CS153 2003S : Sorting

Summary: We consider a variety of techniques used to put a list or vector in order.

Sorting a collection of values -- arranging them in a fixed order, usually alphabetical or numerical -- is one of the most common computing applications. When the number of values is even moderately large, sorting is such a tiresome, error-prone, and time-consuming process for human beings that the programmer should automate it whenever possible. For this reason, computer scientists have studied this application with extreme care and thoroughness.

One of the clear results of their investigations is that no one algorithm for sorting is best in all cases. Which approach is best depends on whether one is sorting a small collection or a large one, on whether the individual elements occupy a lot of storage (so that moving them around in memory is time-consuming), on how easy it is to compare two elements to figure out which one should precede the other, and so on. In this course we'll be looking at two of the most generally useful algorithms for sorting: insertion sort, which is the subject of this reading, and merge sort, which we'll talk about in another reading. We may also discuss others in our general exploration of sorting.

Imagine first that we're given a collection of values and a rule for arranging them. The values might actually be stored either in a list or in a vector; let's assume first that they are in a list. The rule typically takes the form of a predicate of arity 2 that can be applied to any two values in the set to determine whether the first of them could precede the second when the values have been sorted. (For example, if one wants to sort a set of real numbers into ascending numerical order, the rule should be the predicate <=; if one wants to sort a set of strings into alphabetical order, ignoring case, the rule should be string-ci<=?, and so on.)
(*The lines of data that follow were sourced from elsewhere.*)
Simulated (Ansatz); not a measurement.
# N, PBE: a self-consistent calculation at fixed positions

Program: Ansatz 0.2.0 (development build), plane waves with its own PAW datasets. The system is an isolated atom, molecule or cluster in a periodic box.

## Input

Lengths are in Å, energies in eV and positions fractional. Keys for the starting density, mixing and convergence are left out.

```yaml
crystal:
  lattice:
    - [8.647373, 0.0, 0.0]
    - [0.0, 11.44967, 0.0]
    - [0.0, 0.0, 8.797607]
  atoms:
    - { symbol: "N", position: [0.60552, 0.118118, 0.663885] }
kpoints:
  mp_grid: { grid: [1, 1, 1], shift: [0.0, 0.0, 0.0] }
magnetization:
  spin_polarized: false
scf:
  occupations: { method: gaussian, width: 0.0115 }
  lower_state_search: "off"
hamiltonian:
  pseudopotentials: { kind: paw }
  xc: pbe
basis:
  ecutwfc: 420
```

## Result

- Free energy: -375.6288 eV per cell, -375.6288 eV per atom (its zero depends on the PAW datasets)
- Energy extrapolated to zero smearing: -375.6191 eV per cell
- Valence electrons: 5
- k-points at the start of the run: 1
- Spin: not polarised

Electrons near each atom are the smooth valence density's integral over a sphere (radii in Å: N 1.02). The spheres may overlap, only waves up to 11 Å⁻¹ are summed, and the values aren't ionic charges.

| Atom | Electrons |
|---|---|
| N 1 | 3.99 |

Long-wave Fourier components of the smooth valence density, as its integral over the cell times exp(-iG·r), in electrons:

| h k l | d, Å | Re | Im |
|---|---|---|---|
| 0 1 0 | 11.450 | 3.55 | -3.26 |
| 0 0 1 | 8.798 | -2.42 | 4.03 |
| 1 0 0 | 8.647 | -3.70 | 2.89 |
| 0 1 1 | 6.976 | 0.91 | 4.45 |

The Insertion Sort Algorithm

Insertion sort works by taking the values one by one and inserting each one into a new list that it constructs, constantly maintaining the condition that the elements of the new list are in the desired order with respect to one another. Clearly, this condition will not be maintained if each element is added to the new list at the beginning, using cons; instead, the insertion sort adds each element at a carefully selected position within the new list, placing the new element after each previously placed element that precedes it according to the given precedence rule, but before every such element that it precedes. The following procedure, insert-number, adds a new element to a list in exactly this way. For the moment, we'll assume that the elements of the list are real numbers and than we want to sort them into ascending order; <= is therefore used as the ordering predicate.

Inserting Elements

We begin with the procedure used to insert a new value into a list that is already in order.

;;; Procedure:
;;;   insert-number
;;; Parameters:
;;;   new-element, a number
;;;   ls, a list of numbers
;;; Purpose:
;;;   Insert new-element into ls.
;;; Produces:
;;;   new-ls, a new list of numbers
;;; Preconditions:
;;;   ls is a list of numbers arranged in increasing order. 
;;;     That is, (list-ref ls i) is less than or equal to
;;;     (list-ref ls (+ i 1)) for all reasonable values of i.
;;;     [Unverified]
;;;   new-element is a number. [Unverified]
;;; Postconditions:
;;;   new-ls is a list of numbers arranged in increasing order.
;;;   Each element of ls appears in new-ls (the same number of times
;;;     in each list).
;;;   new-element appears in new-ls.
;;;   No other elements appear in new-ls.
(define insert-number
  (lambda (new-element ls)
    (cond ((null? ls) (list new-element))
          ((<= new-element (car ls)) (cons new-element ls))
          (else (cons (car ls) (insert-number new-element (cdr ls)))))))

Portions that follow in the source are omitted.